Quick Guide: Errata, New Versions and Reprocessing
Overview
At times there will be a need to follow up on already published data to address issues around changes in processing or calibration or just that an error was spotted that needs to be corrected for. To manage this, there are ways to prepare and send along these adjustments to already published datasets that revolve around marking these data up with incrementing the version number.
Errata
It can happen that errors are discovered in data that has already been published. These could include erroneous data (e.g. incorrect calibration, errors in the data analysis) or missing variables. In this case the data should be reprocessed and resubmitted to CEDA. Depending on the level of the change the version numbering should be increased according to the guidelines below. Any changes in version number should be amended in the resulting NetCDF file.

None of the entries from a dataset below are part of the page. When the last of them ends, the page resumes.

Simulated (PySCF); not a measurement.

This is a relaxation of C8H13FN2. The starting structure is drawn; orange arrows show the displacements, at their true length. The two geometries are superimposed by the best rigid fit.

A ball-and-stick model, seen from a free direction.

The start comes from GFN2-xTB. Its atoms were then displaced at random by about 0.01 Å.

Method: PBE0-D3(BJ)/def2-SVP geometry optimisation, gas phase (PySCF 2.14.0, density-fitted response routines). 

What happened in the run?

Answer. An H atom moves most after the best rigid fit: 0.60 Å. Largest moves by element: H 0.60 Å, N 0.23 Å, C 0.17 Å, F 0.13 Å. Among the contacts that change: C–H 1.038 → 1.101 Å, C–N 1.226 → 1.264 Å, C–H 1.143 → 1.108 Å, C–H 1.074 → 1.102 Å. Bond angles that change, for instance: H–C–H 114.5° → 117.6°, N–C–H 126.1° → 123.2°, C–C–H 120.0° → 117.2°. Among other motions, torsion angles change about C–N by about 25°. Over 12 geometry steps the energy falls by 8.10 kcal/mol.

New and improved data analysis
It could also be that a new and/or improved data analysis technique has been implemented that was not available when the original dataset was published. Again, the data should be reprocessed and resubmitted to CEDA and the version level should be incremented as indicated below and added to the NetCDF file attributes.
Versioning
NCAS data should follow an established versioning pattern. The one that has been chosen for NCAS data within the NCAS Data Standards follows the commonly used pattern:
m.n.p
Also known as:
Major.Minor.Patch
Where:
- Major (m) versions signify a breaking change from previous major versions. For example, a change in the underpinning data products or data standard being followed.
- Minor (n) versions denote non-breaking but important changes, e.g. a change in the processing chain/calibration that results in a substantive change to data
- Patch (p) versions are to capture small changes such as correcting for mistakes in global metadata fields, but don’t substantively alter the actual data themselves nor their understanding
Is there a need to re-process data?
In some cases (e.g. updating the global attributes) it may be possible to use the previous processed data files and amend them accordingly.
Other cases (e.g. a new analysis technique) may require the raw data to be reprocessed using the updated data analysis software.
Once the data has been reprocessed, it can be resubmitted to the archive using the usual delivery tools. The version numbering should ensure that these files are archived into a new version folder for the deployment, ready for a new catalogue entry and publication. However, flagging this to the CEDA archive is always helpful to make sure that they can look out for these new data and ensure they are shepherded into the right part of the archive and older datasets are marked as superseded with links to the new datasset.